This is limited edition of 100 copies only and these all come signed by the artist Salma Arastu
This hardbound book is 10″/10″ with 96 Full color pages.
The paintings are inspired from the Verses of the Quran which reinforce the scientific concept of the ‘chain of life’ the concept that each species depends on another and this connection between nature and humanity brings joy forever.
The translations and descriptions in simple all inclusive language are contributed by Dr. Basma Abdelgafar.
The book is signed and dated by the artist Salma Arastu
10% from the sales go to The Nature Conservancy
The Quran tells us that everywhere we turn is the face of God. It also tells us that we are surrounded by the signs (ayat) of God which are evident in nature if only we could recognize or “read” them. In Our Earth: Embracing All Communities, Salma Arastu, through her exquisite visual representations of Quranic verses, vividly reminds us of the powerful message that lies at the heart of the Islamic scripture: the divine is manifest in nature. As such, we humans need to learn from it, be respectful of it and be mindful of our obligations as its trustees.
Ali Asani, Murray A. Albertson Professor of Middle Eastern Studies and Professor of Indo-Muslim and Islamic Religion and Cultures, Harvard University
Our Earth: Embracing All Communities is a unique eco art book that offers guidance on living ecologically through vibrant paintings. Salma Arastu brilliantly combines transparent layers of color, penetrating textures, and pen and ink drawings to create luminous paintings that illustrate stories from the Quran of the earth and all living communities.
Daniel Nevers, Executive Director, Berkeley Art Center
I have followed Salma’s work for a long time and have always been impressed with her sincerity, passion and understanding of the dire earth crises, and how to address it with beautiful, thoughtful, and inspiring work. She is a very gifted eco artist, combining science with art; I am grateful for her thoughtful work. I highly recommend adding this book to your collection of EcoArt works.
Andrée Thompson, Founder and Instructor of EcoArt Matters, Laney College and WEAD Board member.
Arastu’s stunning artwork expresses the reception of the Qur’anic message and its profound effects on the hearts, minds, and actions of Muslim believers. The beautiful images from her paintings inspire deep reflection and appreciation of humans’ responsibility as participants in, and stewards of, Creation.
Dr. Anna M. Gade, Ph.D., Vilas Distinguished Achievement Professor, Gaylord Nelson Institute for Environmental Studies, University of Wisconsin-Madison, Author, Muslim Environmentalisms: Religious and Social Foundations (Columbia University Press, 2019)

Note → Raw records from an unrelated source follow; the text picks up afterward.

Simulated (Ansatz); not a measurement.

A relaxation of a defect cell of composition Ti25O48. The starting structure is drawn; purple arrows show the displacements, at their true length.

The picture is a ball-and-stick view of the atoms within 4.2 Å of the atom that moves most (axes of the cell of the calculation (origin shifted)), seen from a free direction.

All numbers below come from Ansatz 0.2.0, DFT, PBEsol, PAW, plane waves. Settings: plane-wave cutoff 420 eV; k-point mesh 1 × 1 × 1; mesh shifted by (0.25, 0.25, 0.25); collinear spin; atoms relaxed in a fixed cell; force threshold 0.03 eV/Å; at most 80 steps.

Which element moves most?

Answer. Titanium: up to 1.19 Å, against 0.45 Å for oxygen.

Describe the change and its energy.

Although religion and science have often been historically at odds, artist Salma Arastu manages to put her finger on the place where they converge, re-affirming the need to preserve the delicate balance of our fragile biosphere through careful stewardship. The pairings between the artist’s lushly colored, delicate drawings of nature with verses from the Quran serve as a prescient reminder that, when it comes to the Climate Crisis, there is very little daylight between what science tells us and what we learn from Faith:
Sam Pelts, Organizer for Extraction: Art on the Edge of the Abyss
I am impressed by the richness of her fluid palette – the dark pinks and deep greens, the bright yellows, and light browns, which remind me of her original homeland in Rajasthan, India, where she was born. Arastu’s painterly allusions to the Qur’an – whether by Arabic script or figural imagery, her persistent and her passionate dedication, reminding us all the idealistic vision and signal importance of coming to know one another, seeking Oneness.
Carol Bier, Research Scholar, Center for Islamic Studies, Graduate Theological Union, Berkeley, California
Paramount in her life and her art is her faith in the unity of an all-embracing divinity and universal human values. Working with many layers of thin paint, her brush produces fluid shapes of joyful dancers set against abstract patterns.
Late Dr. Peter Selz
Art Historian and former curator of Museum of Modern Art and founder of Berkeley Art Museum, Berkeley.